Researchers develop inexpensive and environmentally friendly mechanochemical recycling process
Recover up to 70 percent of lithium from battery waste without the need for corrosive chemicals, high temperatures, or prior sorting of materials: This is made possible by a recycling method developed at the Karlsruhe Institute of Technology (KIT) that combines mechanical processes and chemical reactions. The method allows cost-effective, energy-efficient, and environmentally friendly recycling of a wide variety of lithium-ion batteries. The researchers report in the journal Nature Communications Chemistry (DOI: 10.1038/s42004-023-00844-2).
Lithium-ion batteries permeate our everyday lives: not only do they supply notebooks and smartphones, toys, remote controls and other small devices with power, they also act as the most important energy storage device for the rapidly growing electromobility. The increasing use of these batteries requires economically and ecologically sustainable recycling methods. Today, the main materials recovered and recycled from battery waste are nickel and cobalt, copper and aluminum, and steel. The recovery of lithium is currently still expensive and not very profitable. The available, mostly metallurgical processes consume a lot of energy and/or leave behind harmful byproducts. In contrast, mechanochemistry approaches that use mechanical processes to induce chemical reactions promise higher yields at lower cost, as well as greater sustainability.
Suitable for different cathode materials
Such a process has now been developed by the Institute for Applied Materials - Energy Storage Systems (IAM-ESS) of KIT together with the Helmholtz Institute Ulm for Electrochemical Energy Storage (HIU) founded by KIT in cooperation with the Ulm University and EnBW Energie Baden-Württemberg AG. The researchers present their method in the journal Nature Communications Chemistry. With their method, they achieve a recovery rate of up to 70 percent for the lithium without the need for corrosive chemicals, high temperatures or prior sorting of the materials. "The method is suitable for recovering lithium from cathode materials of different chemical compositions and thus for many different commercially available lithium-ion batteries," explains Dr. Oleksandr Dolotko of KIT's IAM-ESS and HIU, lead author of the publication. "It allows for cost-effective, energy-efficient and environmentally friendly recycling."

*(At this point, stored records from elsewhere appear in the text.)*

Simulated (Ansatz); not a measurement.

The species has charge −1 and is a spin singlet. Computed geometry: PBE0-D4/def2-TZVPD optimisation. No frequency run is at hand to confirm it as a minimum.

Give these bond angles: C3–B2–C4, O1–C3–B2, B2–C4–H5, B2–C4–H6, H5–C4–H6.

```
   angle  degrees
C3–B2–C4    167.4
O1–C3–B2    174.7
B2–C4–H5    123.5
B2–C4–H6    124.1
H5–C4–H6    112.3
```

Reaction takes place at room temperature
For their process, the researchers use aluminum as a reducing agent in the mechanochemical reaction. Since aluminum is already contained in the cathode, the process does not require any additional added substances.
Here's how it works: The battery waste is first ground up. Then they are used in a reaction with aluminum to produce metallic composites with water-soluble lithium compounds. The lithium is then recovered by dissolving the water-soluble compounds in water and then heating them to remove the water by evaporation. Because the mechanochemical reaction takes place at ambient temperature and pressure, the process is particularly energy efficient. Another advantage is the simplicity of the process, which will facilitate its use on an industrial scale. After all, large quantities of batteries will be produced for recycling in the near future.